That was like 10 or something out of close to 100 different use cases around Uber where ML is being used. Over the last three years, we built a platform called Michelangelo, which supports the majority of those use cases. We'll talk a bit now about the philosophy of the platform, and the first version and what it covers.

So the overall mission of my team is to build software and tools that will enable data scientists and engineers around the company to kind of own the end-to-end to deploy and operate these ML solutions that we just saw before, and to do it at full Uber scale. There's a big death experience component to that, because you want to empower the same person to own the end-to-end, from the idea and the prototyping of the model, all the way through deployment and production. The more you can have one person own that process, the faster you can move through it and modeling, word being very iterative, the faster you can move through things has a compounding effect, because there are lots of cycles as you experiment with new models.

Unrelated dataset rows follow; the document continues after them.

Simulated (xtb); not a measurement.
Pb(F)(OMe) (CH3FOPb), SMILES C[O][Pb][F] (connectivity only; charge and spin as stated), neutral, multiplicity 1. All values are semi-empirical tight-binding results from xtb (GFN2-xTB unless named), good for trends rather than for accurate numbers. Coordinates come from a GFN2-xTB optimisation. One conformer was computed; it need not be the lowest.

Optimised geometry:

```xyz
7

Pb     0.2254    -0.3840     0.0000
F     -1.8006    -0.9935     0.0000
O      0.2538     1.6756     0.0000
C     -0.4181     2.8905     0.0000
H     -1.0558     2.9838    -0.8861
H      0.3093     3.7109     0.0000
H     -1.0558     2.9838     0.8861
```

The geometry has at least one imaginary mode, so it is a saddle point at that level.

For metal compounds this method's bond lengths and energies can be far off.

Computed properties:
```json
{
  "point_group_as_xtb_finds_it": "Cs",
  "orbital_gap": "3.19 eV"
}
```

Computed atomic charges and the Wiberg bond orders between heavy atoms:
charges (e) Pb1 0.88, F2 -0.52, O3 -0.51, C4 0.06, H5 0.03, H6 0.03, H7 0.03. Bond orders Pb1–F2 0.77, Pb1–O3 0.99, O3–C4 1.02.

We had a blog post recently. In addition to technology, there's been a lot of organizational and process aspects to ML Uber. They've been quite important in making it work well at scale, in terms of the system scale, but also the organizational scale. There's a blog post we put out recently that describes a bunch of this.

V1 of ML at Uber was really just to enable people to do it. That's been quite successful and powerful. But it wasn't always the easiest thing. V2 is more around how do we improve developer productivity and experience, and increase the velocity of modeling work and deployment work. Again, to facilitate innovation.

Enable ML at Scale

This is a walk-through of the platform, the first verse of the platform, and then we'll talk about the things we're doing now to make it better and faster. One of the early hypotheses that we had, or a vision around the platform, was that Machine Learning is much more than just training models, that there's a whole end-to-end workflow that you have to support to make it actually work well. It starts with managing data, and this actually in most cases ends up being the most complicated part of the process. You have to manage the data sets they use for training the model, which is the features and the labels, and it has to be accurate. You have to build a manager for training and retraining. And then when you deploy the model, you have to get that same data to the model in production.

At Uber, most models are deployed into a real-time prediction service for request response-based predictions. Many times, the data that you need for the model is sitting in Hadoop somewhere. You have to wire up the pipelines running analytical queries against historical data, and then delivering that into a key-value store where the model can read it. A lot of complicated pipelines for getting the right data delivered to the right time and place for the model to use it at scoring time.

Training models. Obviously, you have to actually train the models, we do a bunch there. Model evaluation, modeling work is very iterative, and so you want to be able to have good tools for comparing models and finding out which ones are good or not. Deployments. Once you have a model that you like, you want to be able to click a button or call an API and have it deployed out across your serving infrastructure. And then making predictions, that's the obvious part. Then, monitoring is interesting in that you train models against historical data, you evaluate against historical data. And then when you deploy a model in production, you then don't actually know if it's doing the right thing anymore, because you're seeing new data against the model. So being able to monitor the accuracy of predictions going forward in time becomes quite important.

What we found is that the same workflow applies across all sorts of, or most, of the ML problems we've seen, from traditional trees and linear models to deep learning, supervised and unsupervised, online learning where you're learning more continuously, whether you're deploying a model in a batch pipeline or online or on a mobile phone. And then even as we saw in that marketplace case, it works for classification regression, but also for time series forecasting. For all these things, the same basic workflow holds true, and so we spent time building out a platform to support these things.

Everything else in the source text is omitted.